Rather, I have only a few short things to say:
I’m surprised to feel resistant to revising some first drafts that I wrote way back in the spring. It’s not that I feel they’re finished—oh, haha, so very, very far from that—but I think that I’ve become slightly addicted to the thrill of the first draft, the excitement of discovering what happens next, of watching the story unfold under your hand. In revision, there’s a little excitement as the story shifts and changes, but basically I know what happens. Does this mean I’m bored? Does this mean the story is boring? No wonder revision isn’t so fun when these are the questions spinning in my head.

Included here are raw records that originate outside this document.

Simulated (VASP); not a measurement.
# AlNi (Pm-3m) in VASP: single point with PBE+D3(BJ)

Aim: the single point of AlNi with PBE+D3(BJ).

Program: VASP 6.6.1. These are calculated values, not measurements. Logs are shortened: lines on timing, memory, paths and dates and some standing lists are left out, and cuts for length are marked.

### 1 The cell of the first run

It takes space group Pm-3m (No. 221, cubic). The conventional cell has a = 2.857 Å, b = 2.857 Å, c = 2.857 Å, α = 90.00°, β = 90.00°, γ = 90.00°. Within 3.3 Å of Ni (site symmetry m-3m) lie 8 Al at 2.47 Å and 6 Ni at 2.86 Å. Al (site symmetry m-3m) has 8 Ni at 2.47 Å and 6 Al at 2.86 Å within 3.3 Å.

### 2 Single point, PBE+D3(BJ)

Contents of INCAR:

I still love what one of my favorite writing teachers, Richard Bausch, used to say: “Write until something surprises you.” Lucky for me I don’t have to pay him a royalty every time I say that in a class!
I wrote by hand the other day, and it was interesting how much less I worried about which word was exactly right; it just seemed more urgent to get down any word at all before my hand started to cramp up. Writing on the computer is often start-and-stop, whereas writing by hand felt like an uninterrupted flow.
Just when I think that maybe I should save time and $$ by giving up The New Yorker, I read two amazing pieces: Alice Munro’s short story “Gravel” and Aleksander Hemon’s essay “The Aquarium.” Interestingly, neither is one of my favorite writers (in fact, I may actively be irritated by one of these two), though I guiltily believe that I should like their work. It’s always nice to have one’s eyes opened. The Alice Munro story is online, but the Hemon essay is not.
Does anyone else get sad when replacing and updating an address book? (Does anyone besides me even continue to use a hand-written address book?)
The lesson for the day is JUST BEGIN. When I sat down to write this blog post, I thought I had nothing to say, and in the act of forcing myself to begin, I found something. It may not be much, but “not much” will always trump “nothing”!